These are the two words that Vash the Stampede, the main character of Trigun, bases all of his actions on.
You would think that being an advocate of life, while at the same time being an expert gunman who has an alien-based ability that can literally wipe out an entire city in an instant, Vash would have a more in-depth, descriptive philosophy of how to live his life as responsibly as he can. After all, with great power comes great responsibility. So it shouldn’t be that simple, right? Wouldn’t it be more responsible to create specific rules, such as when it’s appropriate to draw his gun, when he should just lay low, when he should intervene, what calls for action and what doesn’t, etc?

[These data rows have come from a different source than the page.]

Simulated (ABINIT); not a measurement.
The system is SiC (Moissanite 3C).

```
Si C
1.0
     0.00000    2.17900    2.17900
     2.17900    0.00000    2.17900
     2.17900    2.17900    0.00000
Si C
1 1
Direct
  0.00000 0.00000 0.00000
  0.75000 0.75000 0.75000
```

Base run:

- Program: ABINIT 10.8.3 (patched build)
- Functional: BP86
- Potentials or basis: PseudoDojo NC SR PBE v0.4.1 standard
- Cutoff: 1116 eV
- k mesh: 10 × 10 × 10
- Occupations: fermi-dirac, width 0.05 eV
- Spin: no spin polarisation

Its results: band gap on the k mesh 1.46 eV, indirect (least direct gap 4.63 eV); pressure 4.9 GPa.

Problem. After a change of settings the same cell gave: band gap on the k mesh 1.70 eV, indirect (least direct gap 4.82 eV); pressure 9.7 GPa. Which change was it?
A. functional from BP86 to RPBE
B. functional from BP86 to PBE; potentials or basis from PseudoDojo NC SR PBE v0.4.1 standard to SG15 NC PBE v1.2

Not to Vash. In fact, it’s as simple as those two words–love and peace. If anything threatens that wherever he happens to be, Vash makes a point to intervene to stop the threat. In fact, there are many times that Vash never draws his gun, but instead ends the tension by pure brilliance and ingenuity.
Some may find the lack of an extensive list of moral rules and guidelines somewhat disturbing, especially for a man with Vash’s abilities. But, ironically, this simple take on life is what actually makes Vash as effective as he is. The reason being that Vash isn’t tied down to anything but love and peace. That’s his moral compass, and with that simplicity comes spontaneity, journey, new relationships, excitement, and even silliness. Could you imagine if Vash had to analyze every situation in relation to a set of rules before he did anything? By the time he figured something out, it would be too late.
However, simple doesn’t necessarily mean easy. A motto such as Vash’s could be misconstrued as taking the easy way out, but the scars that cover the majority of his body, as well as his prosthetic arm, prove the contrary. Continuously striving to save others from dangerous situations doesn’t come without risk.
And the interesting thing is, Vash just doesn’t seem to care, as long as love and peace are restored. Even being seen as a fool doesn’t faze him. There are multiple times where people call him demeaning names and brush him off as nuisance since he acts ridiculous and silly during dangerous situations, but in actuality he’s just keeping everyone from shooting each other. He doesn’t need to take credit for anything, and he doesn’t care if he’s seen a certain way. Again, his goal is simple, no matter the situation or position he’s in, and this seems to set him free.
Similarly, this concept of simplicity can be applied to Christianity.
“When the Pharisees heard that he had silenced the Sadducees, they gathered together, and one of them, a lawyer, asked him a question to test him. “Teacher, which commandment in the law is the greatest?” He said to him, “‘You shall love the Lord your God with all your heart, and with all your soul, and with all your mind.’ This is the greatest and first commandment. And a second is like it: ‘You shall love your neighbor as yourself.’ On these two commandments hang all the law and the prophets.” Matthew 22:34-40
Sometimes we Christians get so caught up in rules and traditions, instead of the core message that God wants us to understand and apply to our lives, that we can get to the point where our fixation causes us to remain stagnant, not knowing which way to go, what to believe, or when to act. We have so many “religious rules” to remember that, by the time an opportunity comes up to show God’s love to someone else, it has already gone by. We over-analyze everything we think we need to remember as advocates of God.
It’s an understandable place to be in, because it is in fact a big responsibility to represent God’s love. And, yes, it’s important to continuously strive to learn more about God on a daily basis. Traditions should be respected. History is valuable. But perhaps God didn’t intend for our relationship with Him to be that complicated.
What if we took Vash’s approach and kept it simple? Love God and love others. What if those were the only two rules for being a Christian? What would this lead to as we interact with others and go about our day?
I think that Vash is a good example of what love looks like: a life of spontaneity, adventure, relationships, silliness, freedom, and, overall, action. After all, being a follower and friend of Jesus implies action.